Neither science nor religion alone can provide us with moral truth

“The separation between science and human values,” argued Sam Harris last month at the 2010 TED Conference, “is an illusion.” Although a myriad of philosophers believe that moral statements cannot be proven through facts alone, Harris asserted that through science we can indeed deem some actions as more objectively moral than others. Last week, in a discussion with her husband Steven Pinker at the Harvard Hillel, novelist and philosopher Rebecca Goldstein also attempted to bridge the “is-ought gap.” It is reason alone, Goldstein claimed, that necessarily binds us to refrain from hurting others if we expect them to refrain from hurting us.

In a column last month on his New York Times blog, Stanley Fish takes the exact opposite approach. In his review of Steven Smith’s “The Disenchantment of Secular Discourse,” Fish expounds the ineffectiveness of “secular reasons” in justifying political or moral decisions. “While secular discourse,” asserts Fish, can “amass scores of data,” it is unable to tell us what to do with that data. In other words, Fish claims, it is utterly impossible to make value judgments without religious principles.

Both sides in this debate, however, are equally erroneous. There is indeed a logical chasm between what “is” and what “ought” to be that cannot be breached by reason or science, but this does not mean that one must be religious to believe in moral truths.

Values can be reduced to facts, Harris asserts, because all worldly value systems are predicated on fostering the development of “human flourishing.” Just as we know, objectively, what constitutes human health as opposed to sickness, and just as we all strive for health and avoid illness, we can know, factually, what contributes to human flourishing and what does not. It therefore behooves us to make only those decisions that would “maximiz[e] human flourishing.”

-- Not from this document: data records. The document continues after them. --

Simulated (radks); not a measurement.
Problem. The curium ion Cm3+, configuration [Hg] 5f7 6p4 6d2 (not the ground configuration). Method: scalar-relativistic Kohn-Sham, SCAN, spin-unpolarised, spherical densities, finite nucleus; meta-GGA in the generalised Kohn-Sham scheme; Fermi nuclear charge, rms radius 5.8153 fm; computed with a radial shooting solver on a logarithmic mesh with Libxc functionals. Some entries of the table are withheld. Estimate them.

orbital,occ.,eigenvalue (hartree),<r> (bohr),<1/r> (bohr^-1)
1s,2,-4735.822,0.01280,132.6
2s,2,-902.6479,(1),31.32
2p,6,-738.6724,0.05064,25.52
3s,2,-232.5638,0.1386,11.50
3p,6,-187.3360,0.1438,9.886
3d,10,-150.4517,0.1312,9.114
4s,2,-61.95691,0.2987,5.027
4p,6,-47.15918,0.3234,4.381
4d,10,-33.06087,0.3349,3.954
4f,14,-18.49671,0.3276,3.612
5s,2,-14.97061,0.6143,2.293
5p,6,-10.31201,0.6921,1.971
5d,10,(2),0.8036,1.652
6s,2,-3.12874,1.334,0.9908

Goldstein’s attempt to derive morality from reality is different. If she were sunbathing on a beach, Goldstein would excoriate a heavy-set male for stepping right on top of her. Now, if she truly believes that others ought to refrain from harming her, then she has one of two options. Either she should remain unharmed because she alone occupies a special place in the universe or because it is inherently wrong to harm someone else. Since the former is clearly absurd, if she genuinely expects others to abstain from causing her suffering, she is logically bound to do unto others as she would have others do unto her.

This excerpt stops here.